Isabel Hardman Isabel Hardman

MPs are making the refit of Parliament all about them. It isn’t.

Theresa May likes to avoid awkward rows at all costs: that much we already know. Today’s papers carry two stories showing this: she is said to be abandoning plans to give a Brexit speech just in case it causes further divisions in her Cabinet, and is also racking up what The Times estimates is a £230 million bill by delaying the refurbishment of Parliament.

Both the Cabinet and Parliament are dangerously unstable, with chunks falling from them every day. The latter, though, has been here a long time, is one of the most famous buildings in the world, and attracts vast numbers of tourists. Philip Hammond and Greg Clark don’t raise quite so much interest, oddly.

The Conservatives are keen to push back the decision on the works until after the 2022 general election because they are worried that taxpayers will be angry about the huge bill that it will incur. The problem is that avoiding conflict at all costs does include quite a hefty cost in this instance: it’s not just that these works are essential rather than luxury embellishments to the building, but also that civil servants have already left Richmond House, which is supposed to house MPs when they’re turfed out of the Palace, and are in a rented office block up the road.

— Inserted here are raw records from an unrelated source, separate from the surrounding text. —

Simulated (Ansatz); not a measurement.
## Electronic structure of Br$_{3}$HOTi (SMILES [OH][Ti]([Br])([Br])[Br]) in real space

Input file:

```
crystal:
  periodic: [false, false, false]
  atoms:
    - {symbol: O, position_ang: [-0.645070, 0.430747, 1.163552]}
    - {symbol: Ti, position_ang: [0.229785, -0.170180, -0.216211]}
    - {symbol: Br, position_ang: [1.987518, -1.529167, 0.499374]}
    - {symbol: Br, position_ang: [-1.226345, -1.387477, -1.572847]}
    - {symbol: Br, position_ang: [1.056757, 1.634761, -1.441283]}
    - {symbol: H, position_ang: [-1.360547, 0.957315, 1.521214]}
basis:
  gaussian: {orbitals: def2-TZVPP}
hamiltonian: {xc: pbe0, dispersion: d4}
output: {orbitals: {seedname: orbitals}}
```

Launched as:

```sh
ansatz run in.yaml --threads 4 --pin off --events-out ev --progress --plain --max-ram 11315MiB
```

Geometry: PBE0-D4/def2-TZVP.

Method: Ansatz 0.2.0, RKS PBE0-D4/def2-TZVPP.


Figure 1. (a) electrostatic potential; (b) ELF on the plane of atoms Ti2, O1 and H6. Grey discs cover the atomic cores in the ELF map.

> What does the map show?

But it’s unfair to blame Theresa May entirely for the planned delay to the refit of the Palace of Westminster. The reason she wants to give MPs the option to delay the start of the work isn’t just that she is a timid politician: it’s that all politicians are both ridiculously frightened of their own shadows and also rather selfish.

I don’t mean selfish in the sense that caricatures of MPs tend to suggest: money-grabbing, lying, in-it-for-themselves types. It’s that their reaction to the looming cost of repairing the Parliamentary Estate is all about them, and not about the matter in question. They are more frightened of what the public will think of them for spending money on their own building than they are of that building collapsing further. They are so frightened of their own shadows that they don’t see any value in standing by what is indisputably the right decision, and instead hope that some other group of MPs might instead shoulder the public wrath.

There is probably a little bit of jealousy in this too: MPs don’t want to be moved out of the beautiful parliamentary estate where you walk past a stone lion and unicorn every morning when you get off the tube, and where portraits of Elizabeth I greet you as you walk between meetings. They’d rather another cohort had to suffer the indignity of working in a rather more bland office block. All of us who work on the Parliamentary estate feel proud of its architecture, its history, and its quirks – even though few of us really know our way around its labyrinthine corridors particularly well. But if the current inhabitants are so jealously protective of the building they love that they keep it from being repaired, then that is the worst sort of destructive jealousy.

The great irony of this nervousness about telling voters that Parliament needs £4 billion spending on it is that voters already dislike politicians. They are already the least-trusted group. They were already disliked before the expenses scandal, which merely crystallised voter disgust, rather than created it. So if they spend £4 billion on renovating what isn’t their building anyway, but a UNESCO World Heritage Site that belongs to the people of Great Britain and Northern Ireland, then, yes, they might attract some ire. But chances are that this ire existed before the decision, and was merely expressed using the expenses scandal, rather than expensive but necessary building work.

If politicians weren’t so preoccupied with themselves, they would realise that the decision about refurbishment actually has very little to do with them. It’s about protecting an historic building that they only have a right to enter for a few years, but which has stood, in one form or another, since the 11th Century.